Friday, November 16, 2012

Empire Building: EEOC Pushes Discrimination Law Into New Territory.


The Equal Employment Opportunity Commission recently issued a fact sheet describing how the anti-discrimination provisions of Title VII and the ADA can be contorted to apply to domestic violence or stalking situations. The guidance can be found here.

After reading it, my take is that the Commission is trying really hard to make a political statement here, rather than one that involves true legal analysis and application of the law to a new environment. Some of the situations are simply circumstances where an employer maintains a gender based preconception of domestic violence circumstances and acts accordingly. But the really expansive analysis that the Commission conducts simply doesn’t make a lot of sense, except in very, very narrow circumstances where an employer is either improperly linking gender to a particular, stereotypical personality trait, or in situations where no sane or competent employer would engage in such a nitpicky or extended analysis.
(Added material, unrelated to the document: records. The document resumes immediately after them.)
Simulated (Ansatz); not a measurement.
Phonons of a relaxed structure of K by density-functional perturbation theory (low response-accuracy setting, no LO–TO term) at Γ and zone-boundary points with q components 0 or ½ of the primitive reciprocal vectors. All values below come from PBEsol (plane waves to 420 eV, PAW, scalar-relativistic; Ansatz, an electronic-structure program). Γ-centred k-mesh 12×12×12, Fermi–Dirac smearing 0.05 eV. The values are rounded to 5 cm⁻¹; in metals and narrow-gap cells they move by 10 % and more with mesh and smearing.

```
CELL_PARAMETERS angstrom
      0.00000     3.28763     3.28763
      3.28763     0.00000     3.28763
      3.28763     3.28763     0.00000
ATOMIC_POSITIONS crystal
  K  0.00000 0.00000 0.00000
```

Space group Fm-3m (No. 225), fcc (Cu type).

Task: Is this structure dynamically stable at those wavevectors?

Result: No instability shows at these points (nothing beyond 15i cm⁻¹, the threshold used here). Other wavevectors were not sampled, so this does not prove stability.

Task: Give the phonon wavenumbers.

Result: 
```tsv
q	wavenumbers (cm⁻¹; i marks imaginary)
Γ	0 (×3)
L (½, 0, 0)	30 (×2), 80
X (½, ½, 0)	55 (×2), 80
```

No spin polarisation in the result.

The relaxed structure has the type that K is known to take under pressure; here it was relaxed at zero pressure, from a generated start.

For example, the EEOC suggests that an employer might violate Title VII by not hiring a woman subject to domestic violence for fear that she would bring “drama” to the workplace. This scenario automatically presupposes that such an employer would not reject a man for the same reason, something that in my experience is more common. In an equally unlikely scenario, the Commission argues that an employer might violate the ADA by failing to take action to stop employees from harassing a co-worker who has been facially scarred in an attack by a former domestic partner. Seriously? This is not a domestic violence situation; in fact it has nothing to do with domestic violence, and everything to do with the company's harassment policy.

Given the amount of stretching and contorting that is present in this document, I’m pretty sure that it was really a political statement, designed to allow the president and his supporters to argue that they are really, really, really seriously focused on the needs of women. Most employers will not recognize themselves in these scenarios, and have already undertaken appropriate steps to protect their employees and their business.